Answer:Limiting Population: Solving Logistic Equation with P_0

[highlander2k5]

I'm stuck on what to do here. The question reads Consider a population P(t) satisfying the logistic equation dP/dt = aP-bP^2, where B = aP is the time rate at which births occur and D = bP^2 is the rate at which deaths occer. If the intial population is P(0) = P_0 (supposed to be P sub not), and B_0 births per month and D_0 deaths per month are occurring at time t=0, show that the limiting population is M = (B_0*P_0)/D_0.

My question is am I setting this up right? Where do I go from my last spot to get it to look like M = (B_0*P_0)/D_0?

Here's what I got:
1) dP/dt=(aP-bP^2)P
2) dP/dt=(a-bP)P^2
3) integral((1/P^2)+bP)dp = integral(a)dt
4) ? Please Help ?

 

[HallsofIvy]

I'm stuck on what to do here. The question reads Consider a population P(t) satisfying the logistic equation dP/dt = aP-bP^2, where B = aP is the time rate at which births occur and D = bP^2 is the rate at which deaths occer. If the intial population is P(0) = P_0 (supposed to be P sub not), and B_0 births per month and D_0 deaths per month are occurring at time t=0, show that the limiting population is M = (B_0*P_0)/D_0.

My question is am I setting this up right? Where do I go from my last spot to get it to look like M = (B_0*P_0)/D_0?

Here's what I got:
1) dP/dt=(aP-bP^2)P

Since you were told that dP/dt= (aP- bP^2) where did you get that additional P?

2) dP/dt=(a-bP)P^2
3) integral((1/P^2)+bP)dp = integral(a)dt
4) ? Please Help ?

I have no idea where you got (1/P^2 + bP)dP!

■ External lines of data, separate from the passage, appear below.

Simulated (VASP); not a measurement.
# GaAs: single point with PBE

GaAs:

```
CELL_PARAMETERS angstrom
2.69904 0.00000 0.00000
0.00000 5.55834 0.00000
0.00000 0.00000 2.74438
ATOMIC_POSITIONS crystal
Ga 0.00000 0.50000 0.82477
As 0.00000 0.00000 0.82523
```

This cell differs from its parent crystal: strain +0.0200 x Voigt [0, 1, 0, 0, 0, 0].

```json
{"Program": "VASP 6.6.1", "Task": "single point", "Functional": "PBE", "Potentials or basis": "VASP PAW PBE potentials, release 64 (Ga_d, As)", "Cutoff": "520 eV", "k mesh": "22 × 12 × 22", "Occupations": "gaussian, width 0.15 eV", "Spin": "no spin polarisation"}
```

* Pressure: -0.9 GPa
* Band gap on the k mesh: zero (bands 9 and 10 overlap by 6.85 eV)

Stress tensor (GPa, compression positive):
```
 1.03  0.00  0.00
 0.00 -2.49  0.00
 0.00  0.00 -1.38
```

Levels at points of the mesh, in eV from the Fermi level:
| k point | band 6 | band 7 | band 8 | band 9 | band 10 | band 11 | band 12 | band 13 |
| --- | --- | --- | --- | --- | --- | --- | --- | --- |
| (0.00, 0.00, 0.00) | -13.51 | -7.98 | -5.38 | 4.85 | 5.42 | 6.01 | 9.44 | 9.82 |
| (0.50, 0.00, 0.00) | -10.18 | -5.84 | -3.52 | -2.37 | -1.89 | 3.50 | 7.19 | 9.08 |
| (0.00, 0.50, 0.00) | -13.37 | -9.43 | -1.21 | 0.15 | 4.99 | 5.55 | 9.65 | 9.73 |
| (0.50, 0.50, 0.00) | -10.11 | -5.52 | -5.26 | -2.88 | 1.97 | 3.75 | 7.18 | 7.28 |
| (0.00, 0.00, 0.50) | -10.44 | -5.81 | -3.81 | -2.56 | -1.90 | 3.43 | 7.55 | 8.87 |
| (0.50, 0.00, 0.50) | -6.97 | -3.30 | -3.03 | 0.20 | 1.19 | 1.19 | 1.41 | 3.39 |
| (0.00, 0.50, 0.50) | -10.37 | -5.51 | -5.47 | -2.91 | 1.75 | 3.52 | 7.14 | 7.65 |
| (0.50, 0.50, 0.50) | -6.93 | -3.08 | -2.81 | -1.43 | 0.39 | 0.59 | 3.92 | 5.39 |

From dP/dt= (a-bP)P, you get dP/((a-bP)P)= dt and can integrate the left side using "partial fractions".

 

[dhris]

I think you are making it a little more complicated than it needs to be. If you take "limiting population" to mean "steady-state population", what condition does that place on the time derivative? Figuring this out will easily allow you to find M. Then to get the answer in the required form, you will need to figure out what a and b are in terms of P(0), B(0), and D(0).

 

[doubedylan]

I'm stuck on what to do here. The question reads Consider a population P(t) satisfying the logistic equation dP/dt = aP-bP^2, where B = aP is the time rate at which births occur and D = bP^2 is the rate at which deaths occer. If the intial population is P(0) = P_0 (supposed to be P sub not), and B_0 births per month and D_0 deaths per month are occurring at time t=0, show that the limiting population is M = (B_0*P_0)/D_0.

My question is am I setting this up right? Where do I go from my last spot to get it to look like M = (B_0*P_0)/D_0?

Here's what I got:
1) dP/dt=(aP-bP^2)P
2) dP/dt=(a-bP)P^2
3) integral((1/P^2)+bP)dp = integral(a)dt
4) ? Please Help ?

I am having the same problem (I have the same book, hoping bumping this will answer it). The error you had was you should START with dP/dt=aP-bP^2.

I started by separating the eqn into:
(1/aP-bP^2)dp=dt --> (1/(P(a-bP)))dP=dt
From there I tried partial fractions, but the answer seems way to complex.
Anyone know how to answer the initial question the other user typed?

 

[doubedylan]

I think I solved it. You don't integrate. M is known to be the limiting population, and you just need to prove B_o*P_o/D_o which if you substitute is (a/b)

Take P(a-bP) --> (b/b)(P(a-bP), which will can be simplified to bP(a/b-P)
If you compare to kP(M-P), they are equal. a/b is M, which is limiting capacity.